I don’t know if “Zionism” is quite the word, since it’s something I started breathing in from childhood. Only later did I start to think in ideological terms, and there is still some slippage, a hands-breadth, between ‘Zionism’ and the warm, lived reality of my love for Israel. The Hebrew word, “Tziyonut” somehow always rings truer, closer to me, and to the ground.
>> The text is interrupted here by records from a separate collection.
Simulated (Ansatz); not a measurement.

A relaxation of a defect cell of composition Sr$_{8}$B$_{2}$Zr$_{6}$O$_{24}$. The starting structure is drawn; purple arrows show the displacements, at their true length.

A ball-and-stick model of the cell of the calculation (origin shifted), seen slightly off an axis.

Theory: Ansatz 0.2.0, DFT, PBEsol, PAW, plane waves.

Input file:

My father, David, was born in Jerusalem, as was his mother, her parents, and onward, or back, to 1811, when my great-great-great-great grandfather, Shlomo Zalman Zoref, first arrived from Lithuania. He was part of a clutch of immigrants, latter-day disciples of the Gaon (“Great Genius”) of Vilna, a colossal scholar who’d bequeathed his disciples a dual, conflicted, legacy—the conviction that the supreme religious act was cloistered Torah study (and where better than the sepulchral Jewish Palestine of 1811?), and the suggestion, based on his reading of the Kabbalah, and his vibration to the spirit of the times, that the advent of the Messiah could be hastened by worldly means.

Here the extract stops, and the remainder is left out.